What Orange is the New Black Teaches Us About Parenting

NOTE: No spoilers here! If you’re reading this, then you’re my bitch… in a good way, not necessarily in a prison way… and BBFs never ruin good binges! I myself am consuming slowly to savor the show; so I’m still not done with Orange is the New Black, Season 2. Jealous? 

If you’re like me, the ladies of Litchfield State Prison have you locked up and unable to do much else besides watch them in the new season of Orange is the New Black.

Even if you don’t watch the show, you know the premise: Piper Chapman, a bisexual Yuppie with a male fiancé that wears annoying sweaters, goes to jail for being a drug mule for her ex-girlfriend ten years prior. It’s a fish out of water story set in the cesspool of the US prison system.

Although the series is specifically about harsh realities — the injustices of incarceration, the viciousness of the cycle of poverty, racial tension, drug and alcohol addiction, mental illness, and more — it also lends itself to some universal life lessons, too.
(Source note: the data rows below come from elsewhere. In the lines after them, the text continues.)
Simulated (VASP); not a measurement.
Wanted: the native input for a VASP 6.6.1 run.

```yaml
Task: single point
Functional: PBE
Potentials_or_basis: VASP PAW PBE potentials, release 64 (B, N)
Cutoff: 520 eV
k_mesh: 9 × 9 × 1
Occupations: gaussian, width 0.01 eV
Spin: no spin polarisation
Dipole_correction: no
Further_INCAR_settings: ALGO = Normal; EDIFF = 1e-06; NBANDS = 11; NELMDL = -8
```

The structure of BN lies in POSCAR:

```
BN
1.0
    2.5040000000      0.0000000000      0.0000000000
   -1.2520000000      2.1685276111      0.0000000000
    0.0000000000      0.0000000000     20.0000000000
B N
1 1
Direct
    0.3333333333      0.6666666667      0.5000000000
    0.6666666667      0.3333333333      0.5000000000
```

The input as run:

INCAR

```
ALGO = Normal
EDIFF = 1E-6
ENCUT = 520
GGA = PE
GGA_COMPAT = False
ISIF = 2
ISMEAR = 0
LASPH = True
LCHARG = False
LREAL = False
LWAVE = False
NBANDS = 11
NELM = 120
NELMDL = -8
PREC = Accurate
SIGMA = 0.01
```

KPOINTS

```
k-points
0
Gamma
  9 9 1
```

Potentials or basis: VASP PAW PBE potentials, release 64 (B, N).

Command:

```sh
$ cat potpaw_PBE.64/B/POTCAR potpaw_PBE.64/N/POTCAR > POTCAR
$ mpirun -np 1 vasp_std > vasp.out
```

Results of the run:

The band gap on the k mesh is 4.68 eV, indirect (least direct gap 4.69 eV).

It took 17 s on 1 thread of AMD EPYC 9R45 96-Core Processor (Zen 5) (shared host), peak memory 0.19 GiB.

So while you probably shouldn’t look to Orange is the New Black for LITERAL parent role models (i.e., it’s not a good idea to bring your daughters into your drug ring or enlist your sons to help you smuggle contraband), there are several figurative parenting lessons well worth stealing:

1) The punishment doesn’t have to fit the crime. You don’t have to watch OITNB to know this to be true; in the show, Piper was a drug mule just one time a decade prior to her conviction, yet she’s still serving a 15-month sentence in women’s federal prison. In my house, leaving dirty socks laying around in the living room now gets offenders one week cellphone-free — it’s not fair, but so far, it’s working. Also, the system of giving “shots,” which are often arbitrary write-ups for even minor violations, seem like a really good way to keep the kiddos in check.

2) S/he who controls the kitchen wins. Aside from literally having the power to keep people happily fed or systematically starved, the kitchen is the heart of any house — Big House included. Cooking is an excellent stress-reliever (all that chopping!), and doling out treats is a good way to get people’s attention. My kids know I usually keep a bag of chocolate chips hidden somewhere in the kitchen, and I’ve found that even a small handful makes for an excellent bribe. Also, as it is in Litchfield, when I REALLY want to win some favor, I just bust out a Funfetti cake. Works every time.

3) Sometimes other mothers are the best parents. One of the strongest themes in the show is girls looking for mother figures. And some of the girls (i.e., Daya) are locked up with their own moms (i.e., Aleida) or even surrogate moms (Taystee/Vee). While the mothers look out for their kids in their own way, other women are often better at lending comfort and support. The mother-child dynamic is part of the reason, and also, the idea of it taking a village to raise a child holds true everywhere. 

4) Be resourceful: Maybe you think you’re resourceful for keeping baby wipes in your car and bathroom long after your kids need them, but can you light a fire with a battery or have you considered cleaning that stubborn floor stain with a couple of maxi pads strapped to your feet?

5) Find a constructive way to blow off steam: Just like prison guards are people too, parents deserve a break AND a way to authentically express themselves. In OITNB, Officer Joe Caputo plays bass in his band, Sideboob and gardens. Or, for a more cerebral break, take a page out of the inmates book and immerse yourself in a good read (i.e., Anna Karenina [Piper], We are the Goldens [Red], Sinful Chocolate [Taystee], Atonement [Leanne]).

6) We make our own prisons: Of course on OITNB, the ladies are literally behind bars, but as we get to know their backstories, it’s pretty clear that bad choices, poor impulse control, and unwillingness to walk away from a soul-sucking or dead end situation had them locked up long before they ever got busted. Take away societal pressures, expectations, and constraints, and many of the women find themselves freer in jail than they ever have been. Similarly, there is a lot of social pressure on parents to conform to often unrealistic, rigid, and inappropriate standards when it comes to raising a child. (Youth sports, anyone? Today’s academics are rough, too.) Don’t lock your kid in a parenting jail; the key is to know who s/he is, and make decisions about what’s right for your child based on what they need, not what the outside world is pressuring you to do. (Word to Suzanne, “Crazy Eye’s” mom!)

7) You’ve got time. Aside from being OITNB’s brilliant (and/or annoying, depending on how you look at it) original opening song by Regina Spektor, it’s also a good reminder that even when everyone is waiting on you (and that’s usually the case as I traverse well-worn paths to pick up my kids at opposite ends of the earth daily), you’ve still got time. Even if you end up paying for after care every once in a while.

8) Parenting is a life sentence. And that’s a good thing.